How to Properly Get Rid of a Financed Car
Discover clear steps and options for transitioning from your financed car, addressing financial considerations and ensuring a smooth transfer.
Discover clear steps and options for transitioning from your financed car, addressing financial considerations and ensuring a smooth transfer.
It is common for individuals to consider parting ways with a financed vehicle for various reasons. Financial circumstances can shift, making existing car payments difficult to manage. There might also be a change in personal needs, such as requiring a larger vehicle for a growing family or a more fuel-efficient option for a new commute. Understanding the available approaches to responsibly manage a financed car is an important financial step.
Before taking any action with a financed car, gather specific details about the existing loan. A primary piece of information is the current payoff amount, which represents the exact sum needed to fully satisfy the loan today. This amount includes the remaining principal, any accrued interest, and applicable fees, and it often changes daily due to interest accrual. Lenders can provide an official payoff quote, typically valid for a period like 10 days, which accounts for daily interest (per diem) and is much more precise than the balance shown on a monthly statement.
Understanding the original loan terms is also crucial, including the total loan duration and the interest rate. Review the loan agreement for any early payoff penalties. While not all auto loans have these, some lenders might charge a fee if the loan is paid off sooner than scheduled.
Finally, know who holds the car’s title. The lender, also known as the lienholder, typically retains the vehicle’s title as collateral until the loan is fully repaid. This lien gives the lender a legal claim to the vehicle, and its release is a necessary step in transferring ownership.
Two common pathways for individuals looking to transition out of a financed car involve selling it to a private party or trading it in at a dealership.
When selling a financed car to a private party, the loan must be fully paid off to release the lien and allow for title transfer. The seller typically obtains a payoff quote from their lender, and the buyer’s funds are then used to cover this amount. It is often recommended to complete this transaction at the lienholder’s office, where the buyer can directly pay the lender, or the seller can pay off the loan beforehand. Determining a fair market value for the car using online valuation tools helps in setting a competitive sale price.
Alternatively, trading in a financed car at a dealership simplifies much of the process. Dealerships are accustomed to handling vehicles with existing loans and will typically pay off the old loan directly to the lienholder. The trade-in value of the vehicle is then applied towards the purchase of a new car. If the trade-in value exceeds the loan balance, the positive equity can reduce the cost of the new vehicle. If the loan balance is greater than the trade-in value, the dealership may incorporate this negative equity into the new car’s financing.
Beyond traditional selling or trading, other strategies exist for managing a financed car.
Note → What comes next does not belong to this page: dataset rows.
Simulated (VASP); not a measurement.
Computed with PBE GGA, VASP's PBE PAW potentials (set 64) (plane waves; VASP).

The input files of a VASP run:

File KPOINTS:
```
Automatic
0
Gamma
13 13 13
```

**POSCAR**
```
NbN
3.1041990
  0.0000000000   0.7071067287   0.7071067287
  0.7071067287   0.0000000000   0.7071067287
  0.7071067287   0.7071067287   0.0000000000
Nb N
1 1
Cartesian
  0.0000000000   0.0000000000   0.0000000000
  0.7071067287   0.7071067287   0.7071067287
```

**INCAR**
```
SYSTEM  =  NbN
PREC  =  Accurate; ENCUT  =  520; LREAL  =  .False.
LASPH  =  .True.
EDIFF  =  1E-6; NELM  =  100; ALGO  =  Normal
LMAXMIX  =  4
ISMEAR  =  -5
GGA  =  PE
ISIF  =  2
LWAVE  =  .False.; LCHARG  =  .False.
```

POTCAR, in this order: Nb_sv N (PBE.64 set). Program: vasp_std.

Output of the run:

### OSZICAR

Refinancing the existing car loan is a common approach to adjust the financing terms. This involves taking out a new loan to pay off the current one. Refinancing can potentially lead to a lower interest rate, which reduces the total interest paid over the loan term, or a lower monthly payment if the term is extended. A shorter loan term is also an option through refinancing, allowing for faster payoff.
Loan assumption occurs when another party takes over the existing car loan. However, most lenders do not permit loan assumption. If they do, the new borrower must undergo a credit check and qualify for the loan under its original terms. The process is similar to applying for a new car loan, requiring the new borrower to meet the lender’s criteria.
Voluntary surrender, also known as voluntary repossession, involves returning the vehicle to the lender because the borrower can no longer afford the payments. While it avoids the surprise of an involuntary repossession, it is still reported as a negative mark on a credit report. After the surrender, the lender sells the vehicle, and the borrower remains responsible for any deficiency balance, which is the difference between the loan amount and the sale price, plus any associated fees.
Negative equity occurs when the outstanding balance on a car loan is greater than the vehicle’s current market value. This situation is common due to vehicle depreciation and can present a challenge when attempting to sell or trade a financed car.
One direct way to resolve negative equity is to pay the difference out of pocket. For example, if selling the car for $15,000 but owing $18,000, the borrower would need to pay $3,000 to fully satisfy the loan. This ensures the lien is released, and the title can be transferred to a new owner.
Another common method is rolling the negative equity into a new car loan. The outstanding deficit from the old loan is added to the principal of the new car loan. While this avoids an immediate out-of-pocket payment, it increases the total amount financed for the new vehicle, leading to higher monthly payments and more interest paid over the new loan’s term. This can also put the new car into a negative equity position from the start. A personal loan might also be an option to cover the negative equity, separating it from the new vehicle financing.
Final administrative and legal steps are important to ensure the process is completed correctly. It is important to obtain a final, official payoff quote from the lender just before the transaction. This quote ensures the precise amount, including any per diem interest, is paid to close the loan.
The next step involves ensuring the loan is fully paid off. After the loan is satisfied, the lienholder will initiate the release of the lien. This process typically involves the lender notifying the state’s motor vehicle department, which then processes the clear title. The time it takes to receive a clear title can vary by state, ranging from a few days to several weeks.
Finally, the vehicle’s ownership must be formally transferred to the new owner. This usually involves signing the vehicle’s title over and completing any necessary state-specific paperwork for title and registration. It is also prudent to confirm with the original lender that the loan account is officially closed and there are no further obligations. Requesting a paid-in-full letter or confirmation of account closure provides documentation of the completed transaction.